BOOGIE NIGHTS A film review by Andrew Hicks Copyright 1997 Andrew Hicks / Fatboy Productions
(1997) ***1/2 (out of four)
BOOGIE NIGHTS is a movie that mixes two of my favorite things -- Marky Mark and pornography. I'm being sarcastic, of course.
Like PULP FICTION, this is an intelligent epic of the tasteless, a movie that makes sweeping points about our society and has likeable people doing reprehensible things. Written and directed by Paul Thomas Anderson, BOOGIE NIGHTS forgoes the gynecology and eroticism in painting sex as cold, emotionless and mainly just a commodity, and its success is finding the humor of '70s porn business as well as the sadness.
In that sense, it's like THE PEOPLE VS. LARRY FLINT, alternating between being fascinating and funny in its realistic portrayal of the motivations of pornographers and focusing on the empty lives of those who make their living this way. Its main actors, Mark Wahlberg and Burt Reynolds, are two people I'd never thought I'd praise, but they do great work in BOOGIE NIGHTS, as do the people you'd expect to kick ass, like Julianne Moore, Don Cheadle (from ROSEWOOD) and William H. Macy.
The story begins in 1977, as 17-year-old Wahlberg is washing dishes in a nightclub populated by an adult filmmaker (Burt Reynolds, in perhaps his most disgusting hairpiece yet). Reynolds likes what he sees in young Wahlberg -- youth, muscle tone, a 13-inch penis -- and entices him back to his den of sin, where Wahlberg gets it on with fellow high school student Rollergirl (Heather Graham), who never removes her roller skates. After a pool party, Wahlberg agrees to join the porn star family under the name Dirk Diggler.
It's in these early scenes that we meet the other family members. There's Moore, a single mother who has been denied custody of her children because she's, well, a coke whore, acting as surrogate mother and sex partner to the other porn stars instead. Cheadle is a second-string actor hoping to make it big in the world of stereo sales, Macy is one of the crew and can't seem to keep his wife (real-life porno queen Nina Hartley) from humping everything in sight and John C. Reilly is Wahlberg's best friend and a damn good porn actor in his own right.
In about 150 minutes, BOOGIE NIGHTS covers five years in the pornography industry, from the rise and fall of Dirk Diggler to the decline of porn as an art form. That's the funniest thing about this movie, the conviction held by all the characters that they're making something significant. The Reynolds character's main goal is to make a XXX-rated movie that is so good that its customers stay in the theater long after sticky-ing up the floor and Dirk helps him out by making some hilarious action hero porno flicks.

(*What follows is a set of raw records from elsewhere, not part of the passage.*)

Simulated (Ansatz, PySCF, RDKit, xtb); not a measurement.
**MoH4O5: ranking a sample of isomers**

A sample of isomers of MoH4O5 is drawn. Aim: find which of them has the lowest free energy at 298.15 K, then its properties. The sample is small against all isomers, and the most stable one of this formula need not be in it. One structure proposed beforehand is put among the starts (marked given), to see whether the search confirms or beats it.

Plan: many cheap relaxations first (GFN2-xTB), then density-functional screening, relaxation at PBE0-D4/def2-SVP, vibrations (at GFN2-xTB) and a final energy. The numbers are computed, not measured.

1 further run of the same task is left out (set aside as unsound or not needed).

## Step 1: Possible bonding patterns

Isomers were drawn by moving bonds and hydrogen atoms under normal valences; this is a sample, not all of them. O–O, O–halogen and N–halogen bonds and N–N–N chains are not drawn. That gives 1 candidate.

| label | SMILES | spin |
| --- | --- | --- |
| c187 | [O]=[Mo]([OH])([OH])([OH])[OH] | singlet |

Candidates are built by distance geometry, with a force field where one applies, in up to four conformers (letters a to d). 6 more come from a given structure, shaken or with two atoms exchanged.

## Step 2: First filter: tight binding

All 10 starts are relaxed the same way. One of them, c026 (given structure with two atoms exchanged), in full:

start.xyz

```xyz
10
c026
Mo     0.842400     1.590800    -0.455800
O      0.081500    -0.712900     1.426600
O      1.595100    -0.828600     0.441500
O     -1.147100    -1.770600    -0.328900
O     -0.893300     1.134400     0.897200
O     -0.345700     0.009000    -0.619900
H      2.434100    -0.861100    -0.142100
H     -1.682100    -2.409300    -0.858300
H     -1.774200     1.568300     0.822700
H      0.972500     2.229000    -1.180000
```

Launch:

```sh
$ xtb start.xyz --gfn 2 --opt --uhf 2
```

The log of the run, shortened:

BOOGIE NIGHTS, like LARRY FLINT, humanizes something most people don't think of as very worthy of epic treatment. A lot of its middle scenes, the ones involving Dirk's brief recording career and the imminent arrival of videotape as the medium for porno, are amusing, but the closing scenes pack a punch. This is the kind of movie that makes you laugh, (maybe) makes you cry and makes you sit in shock. It's frank without being graphic, emotional without being melodramatic and funny without being unbelievable.